Holomorphic domain of $ \Phi\left(z\right)=\ln\left(\frac{z-a}{z+a}\right)$ I have to find a domain $D$ of the complex plane where the function ( $a \in \mathbb{R}^{*+}$ ) defined by
$$
\Phi\left(z\right)=\ln\left(\frac{z-a}{z+a}\right)
$$
is holomorphic. Hence i search for the set of points where it is not holomorphic.
I guess the point $z=-a$ is one of them and that
$$
\frac{z-a}{z+a} \in \mathbb{R}^{-}
$$
I've chosen $z=x+iy$ and i've found that $y$ must be $0$ ( dont know if i'm correct ) and that $x$ must be
$$
\frac{x+a}{x-a}=K \in \mathbb{R}^{*-}$$
What should I do ?
$$
 A: For the nature of the logarithm, after choosing an angle for the $Arg$ function, you have discontinuity on the negative line $\{x+iy:x\leq 0\}$.
We can look for such values: for $z$ complex
$$ \frac{z-a}{z+a} = \frac{(x-a)+iy}{(x+a)+iy} \frac{(x+a)-iy}{(x+a)-iy} = \frac{(x-a)(x+a)-iy(x-a)+iy(x+a)+y^2}{(x+a)^2+y^2} = \frac{x^2+y^2-a + i2ya}{(x+a)^2+y^2} \in \mathbb{R}^-_0 \quad \iff \quad \begin{cases}
x^2+y^2-a^2 \leq 0 \\
2ya = 0, \\
\end{cases}
$$
with the further condition that in $(x,y)= (a,0)$ the function is not even defined, as given by the denominator.
At this point we have three cases to analyze:


*

*$a=0$, the second equation is automatically satisfies, therefore we get $x^2+y^2-a^2 = x^2+y^2 \leq 0$ if and only if $x+iy=0$, that is, the function is not analytic in the origin.

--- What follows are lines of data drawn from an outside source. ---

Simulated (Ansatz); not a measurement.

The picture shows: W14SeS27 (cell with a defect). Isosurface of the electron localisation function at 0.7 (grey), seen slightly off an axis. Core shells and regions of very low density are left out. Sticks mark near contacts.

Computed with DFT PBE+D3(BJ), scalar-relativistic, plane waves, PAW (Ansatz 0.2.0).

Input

*$a<0$, then the second equation gives us $y=0$, so that we need $x^2+y^2-a = x^2-a\leq 0$ if and only if $x^2\leq a < 0$, impossible, which means that the function is everywhere holomorphic but in $(a,0)$ as discussed before.

*$a>0$, then $y=0$ and $x^2+y^2-a =x^2-a\leq 0$ if and only if $|x|\leq \sqrt{a}$, that is, $\phi$ is holomorphic everywhere but in $\{x+iy:-\sqrt{a}\leq x\leq \sqrt{a}\} \cup \{(a,0)\}$.